Discussion on Synchronous Crate Concurrency Refactor using Stackful Coroutines Model in Rust
Hello Rustaceans!
Following several month of internal discussion and then the release of bincode-next v3.0.0-rc.7, bincode-next experimentally supports Asynchronous decoding by using Stackful Coroutines Model (or more precisely, by using async fiber framework) behind the optional async-fiber feature gate. Using the Stackful Coroutines Model, we have achieved Concurrency Support without rewriting the main part of the crate and the serde ecosystem, and at the same time, preserved high Concurrency performance (on my old Latitude 5400, about 1.2M ops/s, but more precise benchmark are under way and will be released shortly). But the problem is, this Stackful Coroutines Model using async fiber heavily relies on low level assembly and unsafe actions, which, although we try out best to ensure its safe, has some limitation under the current compiler utilities. And as it is Stackful, it also has some performance cost (though very much limited because of our stack pool implementation and the virtual memory table techniques of modern OS, and has an unexpected benefit which makes its performance very much more smooth under high Coroutines situation) and is not compatible with no-std environment.
Pros and Cons of our Approach
Although this is very much the basic knowledge of Asynchronous engineering, in order to make the reader have a clearer picture, we will repeat the pros and cons here.
Pros
- Using the async fiber model, we partially solve the function coloring problem of the Stackless Asynchronous Model, bridging the Synchronous ecosystem and the Asynchronous ecosystem (especially the serde problem).
- Performance mostly smooth under high concurrency status (near linear), and friendlier for the CPU branch predictor (huge Finite State Machine in Stackless Asynchronous Model often drag the performance when under high concurrency).
- Easy to use API just like normal async function.
- ...
Cons
- Safety issue that requires the user to do not write thread local dependent actions in the manual defined Decode trait implementation (the TLS issue).
- Tools like Miri, LLDB, AddressSanitizer, Tokio tracing, Kani will stop working correctly (which force us to use Loom, Proptest and fuzzing for testing).
- Because we use low level assembly instructions, cross platform testing is a problem.

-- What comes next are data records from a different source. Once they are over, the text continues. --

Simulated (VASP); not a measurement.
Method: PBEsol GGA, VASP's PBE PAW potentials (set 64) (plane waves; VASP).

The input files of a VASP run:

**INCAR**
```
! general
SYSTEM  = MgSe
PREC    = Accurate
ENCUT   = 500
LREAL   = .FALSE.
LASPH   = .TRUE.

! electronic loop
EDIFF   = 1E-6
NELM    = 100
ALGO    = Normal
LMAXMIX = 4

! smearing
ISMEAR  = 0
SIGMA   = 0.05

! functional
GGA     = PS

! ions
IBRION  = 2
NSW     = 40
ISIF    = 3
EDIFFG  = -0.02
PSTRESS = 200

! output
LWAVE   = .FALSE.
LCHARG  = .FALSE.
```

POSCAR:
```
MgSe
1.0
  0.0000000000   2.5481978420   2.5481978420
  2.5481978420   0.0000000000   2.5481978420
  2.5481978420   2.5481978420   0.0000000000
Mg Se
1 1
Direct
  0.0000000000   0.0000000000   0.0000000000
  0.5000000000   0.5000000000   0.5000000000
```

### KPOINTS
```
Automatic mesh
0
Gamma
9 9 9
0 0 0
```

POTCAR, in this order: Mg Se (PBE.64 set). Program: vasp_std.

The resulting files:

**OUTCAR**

- The Philosophy issue (See the following section for more details).
- ...
The Philosophy issue
As we all know, Rust, at its core, has its philosophy of zero cost, safety by default and so on. But this approach using low level assembly and is stackful, contradicting with the Rust way in some sense (we think everyone knows this and the reply to this post certainly knows this better...). But in another sense, maybe, just maybe, everything in Rust is to some extend, servicing the engineering need. So could we just define the Rust philosophy to be providing flexible and high performance tools for engineering practices instead of defining pure safe rust as the only symbol of the rust philosophy? Maybe yes, but maybe no (myself is devoted in the field of theoretical physics, if you found what I said a little bit confusing you could just ignore it). As this is more of a philosophy issue, there shall be not a definitive answer. So let's just keep ourselves open-minded (just like according to the CoC of our community) and discuss.
Links
Code Repository: GitHub - Apich-Organization/bincode: Bincode-next: The next official rust implementation of bincode · GitHub
Discord Server: Apich Organization
Contact E-Mail: info@apich.org
Note: We know that if been asked, the std team, compiler team, lang team, and many other developers or ecosystem developers of rust will certainly opposite this idea of using stackful coroutines model, but its just an engineering approach, though not idiomatic. We hope that as for the reply of this post, we would keep reasonable and rational, instead of go emotional.